Coursify

Retrieval-Augmented Generation (RAG) — From Fundamentals to Production-Ready Agentic RAG Systems

RAG Architecture Deep Dive

30 mins

Explore the three-stage RAG architecture — Indexing, Retrieval, and Generation. Learn how data transforms from raw files into a dynamic AI brain.

Learning Goals

  • Identify the three primary stages of the RAG architecture.
  • Trace the data flow through Indexing (Ingest, Chunk, Embed, Store).
  • Understand the role of the Vector Database in the Retrieval stage.

The 3 Pillars of RAG

A professional RAG system is not just one script; it is a multi-stage data pipeline. To build one, you must master three distinct architectural stages:

  1. Indexing (Offline): Preparing your data. This happens before the user asks a question.
  2. Retrieval (Online): Finding the relevant data in milliseconds.
  3. Generation (Online): Using the data to create a high-quality answer.

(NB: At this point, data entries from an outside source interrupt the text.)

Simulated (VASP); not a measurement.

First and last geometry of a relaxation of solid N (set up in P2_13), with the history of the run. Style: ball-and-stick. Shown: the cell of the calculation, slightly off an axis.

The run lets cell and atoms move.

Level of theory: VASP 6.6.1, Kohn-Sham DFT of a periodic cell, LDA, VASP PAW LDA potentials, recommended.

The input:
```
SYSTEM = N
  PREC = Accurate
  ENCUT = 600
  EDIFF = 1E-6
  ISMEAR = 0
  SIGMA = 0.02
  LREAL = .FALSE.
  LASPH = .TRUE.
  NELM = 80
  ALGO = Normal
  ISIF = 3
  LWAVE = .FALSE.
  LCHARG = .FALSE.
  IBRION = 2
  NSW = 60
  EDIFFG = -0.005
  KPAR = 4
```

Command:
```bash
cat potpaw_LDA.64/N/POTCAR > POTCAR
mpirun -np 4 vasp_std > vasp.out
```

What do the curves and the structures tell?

Building a RAG Pipeline From Scratch

The Indexing (ETL) Pipeline

  1. 1
    Step 1

    Loading raw files (PDFs, Markdown, Web Pages) into the system using specialized loaders.

  2. 2
    Step 2

    Breaking large documents into smaller pieces (e.g., 500-token snippets) so the model isn't overwhelmed.

  3. 3
    Step 3

    Converting each chunk into a high-dimensional array of numbers (a vector) that represents its meaning.

  4. 4
    Step 4

    Saving the vectors and their original text in a specialized Vector Database (like Pinecone, Chroma, or Weaviate).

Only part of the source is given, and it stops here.